Wednesday, March 14, 2007

Khalid Shaikh Mohammed Admits 9/11, WTC 1993, Plot To Kill Clinton

Terrorist compares self, Osama bin Laden to American Revolutionary War hero George Washington

By J.M. Berger

Comparing himself to George Washington, al Qaeda mastermind Khalid Shaikh Mohammed confessed his role in the September 11 attacks.

He also said he was responsible for the 1993 World Trade Center bombing, according to a transcript of his military tribunal hearing at Guantanamo Bay. It is the first time such a claim has been openly advanced.

Full transcript (PDF)

Mohammed was also charged with being the author of the 1995 Bojinka plot, a thwarted plan to bomb a dozen U.S.-bound airliners during a 48 hour period. Both the World Trade Center bombing and Bojinka also involved Mohammed's nephew Ramzi Yousef.

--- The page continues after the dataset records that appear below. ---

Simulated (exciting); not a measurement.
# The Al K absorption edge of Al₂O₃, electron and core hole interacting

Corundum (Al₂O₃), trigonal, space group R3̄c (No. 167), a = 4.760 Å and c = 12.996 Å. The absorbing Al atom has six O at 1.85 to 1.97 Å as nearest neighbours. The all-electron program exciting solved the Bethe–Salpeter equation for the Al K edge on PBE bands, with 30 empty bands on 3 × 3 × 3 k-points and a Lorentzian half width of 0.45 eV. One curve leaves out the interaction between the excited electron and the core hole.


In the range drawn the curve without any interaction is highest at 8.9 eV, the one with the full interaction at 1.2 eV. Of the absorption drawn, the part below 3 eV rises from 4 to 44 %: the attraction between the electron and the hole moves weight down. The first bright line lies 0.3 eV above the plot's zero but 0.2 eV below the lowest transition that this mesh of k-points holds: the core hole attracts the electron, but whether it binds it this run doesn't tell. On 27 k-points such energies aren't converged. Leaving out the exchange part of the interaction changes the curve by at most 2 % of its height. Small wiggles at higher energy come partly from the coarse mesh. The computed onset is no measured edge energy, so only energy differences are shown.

In his statement before the tribunal (partly by Mohammed himself and partly read by his appointed representative), Mohammed disputed several points among the charges, denying charges that he claimed to be head of al Qaeda's military committee and that he had received operation funding from Islamic extremists in Kuwait.

He also disputed the spelling of his name in the summary of evidence against him.

"Ninety percent of what is written is wrong," Mohammed said to the court.

However, Mohammed was frank about his status regarding the United States.

"I will not regret when I say I'm enemy combatant," he said.

Mohammed confessed that he had sworn bayat (an oath of loyalty) to Osama bin Laden, and said he was a member of the "al Qaeda council."

He also said he was media operations director for al Qaeda's As-Sahab production company, answering to Ayman Al-Zawahiri, al Qaeda's second-in-command.

Mohammed confessed to being "operational director" for September 11, underneath military commander Abu Hafs al Masri. He said he trained and housed the hijackers in Kandahar, Afghanistan.

"I was responsible for the 1993 World Trade Center operation," Mohammed said, the first documented claim linking him to that attack.

He confessed to a laundry list of other plots. Mohammed stated that preior to 1994 or 1995, his plots were not linked to al Qaeda. The dividing line was not clear from Mohammed's statement, presumably due to his command of English.

"Before I remember al Qaeda which is related to Bojinka Operation, I went to destination involve to us in 94, 95," he said.

Among the plots he claimed were the Bali nightclub bombings and the shoe bombing attempted by Richard Reid. He said he had financed efforts to assassinate several former U.S. presidents.

Among those was a 1994 to 1995 plot to assassinate former President Bill Clinton in the Philippines. He said he shared responsibility for a contemporaneous plot to assassinate Pope John Paul II in Manila, but said he was not primarily responsible for that plan.

Mohammed also appeared to claim responsibility for the 1993 "Day of Terror" plot, a thwarted attack for which blind Sheik Omar Abdel Rahman was convicted. He confessed to managing plots to attack the United States with anthrax and dirty bombs.

The long list of attacks to which Mohammed confessed complicity may be exaggerated. However, he was already suspected in many of the plots. One plot -- the third one listed, directly after 9/11 and the World Trade Center bombing -- was redacted.

UPDATE: The Pentagon later released a revised transcript revealing that Mohammed confessed to the murder of journalist Daniel Pearl. Mohammed said the murder was not connected to al Qaeda. END UPDATE

Mohammed refused to be sworn in before the tribunal. Through a translator, he said "Take an oath is part of your tribunal and I'll not accept it."

He also spoke candidly about his role.

"I'm not making myself (a) hero when I said I was responsible for this or that. But you are military men. You know very well there (is) language for any war," he said.

"For sure, I'm American enemies," he said later. "When we made any war against America, we are jackals fighting in the nights."

He compared himself and his fellow jihadists to George Washington, at one point, saying bin Laden was doing "the same thing. He is just fighting. He needs his independence. ... If now we were living in the Revolutionary War, and George Washington, he being arrested through Britain, for sure they would consider him enemy combatant."

Citing a "funny story," Mohammed said that agents of Arab governments who had been sent to assassinate bin Laden had been arrested and imprisoned as enemy combatants.

"When they say we are enemy combatant, that right," he said. "We are. But I'm asking you again to be fair with many detainees which are not enemy combatant."


Views expressed on INTELWIRE are those of the author alone.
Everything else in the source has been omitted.